Atomic Ranch

From the early 1950s into the ’60s, ranch houses—especially in California—often included ornamental dovecotes. They were a common feature on so-called Rustic- and Storybook-style homes, which were also characterized by windows with diagonal muntins, scalloped bargeboards, and other Disneyesque details.

But the roots of the ranch-house dovecote seem to lie in medieval Europe, where freestanding masonry dovecotes, often in the form of cylindrical towers, were used to attract wild pigeons (which were identical to the feral pigeons that now infest cities worldwide). Once they’d taken up residence in the cote, the birds could be harvested for meat as needed, and their manure spread on fields to improve crop yields.

The right to a dovecote, however, was limited to the nobility. Commoners were barred from raising pigeons of their own, even though their grain crops provided much of the food that fattened the free-ranging birds for the local nobleman’s table.

In 1950s America, of course, those old rules no longer applied. The owner of even the humblest ranch house was now free to assume the trappings of nobility by keeping pigeons himself or herself—or at least to seem to keep them.

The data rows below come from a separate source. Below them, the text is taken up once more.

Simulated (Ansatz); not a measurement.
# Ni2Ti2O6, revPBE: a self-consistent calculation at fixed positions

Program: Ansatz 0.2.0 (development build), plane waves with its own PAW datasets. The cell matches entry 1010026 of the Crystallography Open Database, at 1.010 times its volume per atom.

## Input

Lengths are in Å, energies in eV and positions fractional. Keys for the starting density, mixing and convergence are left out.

In reality, few suburban home buyers had a taste for roast pigeon, and fewer still wanted to share their homes with live pigeons. To deny the birds themselves any sort of a foothold, the seemingly inviting openings in housing-development dovecotes either were closed off with screening, led to impossibly small cavities, or were simply painted-on imitations of actual holes.

But they weren’t always completely nonfunctional: Some resourceful builders found that screened pigeonholes were a fine way to provide code-required attic ventilation.